There is an clear tension between individual publishing (like on a blog) and communal publishing (like on a forum, Facebook page, or some other commenting thread). Rather than a tension to avoid, the mutually exclusive benefits of these two activities deserve critical distinction and, sometimes, simultaneous usage.
I’ve been thinking a lot about these distinct authorial activities in my classes this year, but more specifically they pose a central question in my work on #ATLDomain and Project One at Georgia Tech. What are the pedagogical affordances of reflection in communal space (an LMS, G+, Facebook, or a wiki space)? What about in a network of connected single author blogs? What about the alternatives that present themselves in the space between these two poles – Twitter chats, syndicated blogs in a central location, or group authored sites?

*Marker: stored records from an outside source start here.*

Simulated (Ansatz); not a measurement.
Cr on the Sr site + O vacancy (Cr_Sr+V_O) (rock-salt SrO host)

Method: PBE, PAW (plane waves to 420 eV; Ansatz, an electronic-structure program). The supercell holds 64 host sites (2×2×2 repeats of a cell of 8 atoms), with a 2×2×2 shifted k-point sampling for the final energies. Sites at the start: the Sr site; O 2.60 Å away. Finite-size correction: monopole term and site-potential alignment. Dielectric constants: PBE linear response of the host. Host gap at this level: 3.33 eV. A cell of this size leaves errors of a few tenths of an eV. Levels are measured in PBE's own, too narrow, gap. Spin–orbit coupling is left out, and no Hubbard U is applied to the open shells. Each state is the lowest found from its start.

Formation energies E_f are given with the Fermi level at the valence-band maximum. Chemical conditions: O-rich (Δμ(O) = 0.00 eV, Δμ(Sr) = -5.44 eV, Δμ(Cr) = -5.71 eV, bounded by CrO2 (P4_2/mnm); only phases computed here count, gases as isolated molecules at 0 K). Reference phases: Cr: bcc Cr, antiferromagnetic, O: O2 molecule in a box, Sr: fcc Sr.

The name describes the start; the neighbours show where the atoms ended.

In my work on Georgia Tech’s Project One we spent our first two weeks deciding whether to build the digital experience exclusively in Mahara (a single author platform designed for portfolio construction) or to combine Mahara with a communal space like Instructure’s Canvas. I felt pretty strongly that we needed a central place where participants could interact together before they were thrown to the wilderness of self-publishing. It CAN be a wilderness. It’s easy to forget that the largest, most famous connectivist MOOCs are full of educators and autodidacts who want to build networks. How easily, we keep asking ourselves, does this translate to a more traditional learner? How does it (or can it) transform her?
In my ENGL1102 class (Our Hybrid Selves) this semester, I experimented with a Google+ Community to substitute for an LMS, expecting that it would encourage more interactivity (which it did). The problem was that discrete posts (from me with readings, from students with reflections, reading suggestions, etc.) got buried and unmanageable pretty quickly. It taught us that G+ Communities have a pretty useful search function meaning that posts can use hashtags for aggregation. Ultimately, though, I shifted back to the separate WordPress site that housed syllabus to communicate readings and activities.
Ultimately our team went with a negotiated settlement: use of Mahara (for participant publishing and engagement) along with a public facing blog to communicate formal components of the experience. These questions don’t have cookie-cutter answers, though. In the Domain 101 faculty development course that David Morgen and Dave Fisher have built at Emory this summer, they’re using Canvas, and I think that’s the right choice.
These are the poles: communal, interactive space vs. individual outposts that are tied together (with RSS feeds or other methods). The critical space between them is on mind lately.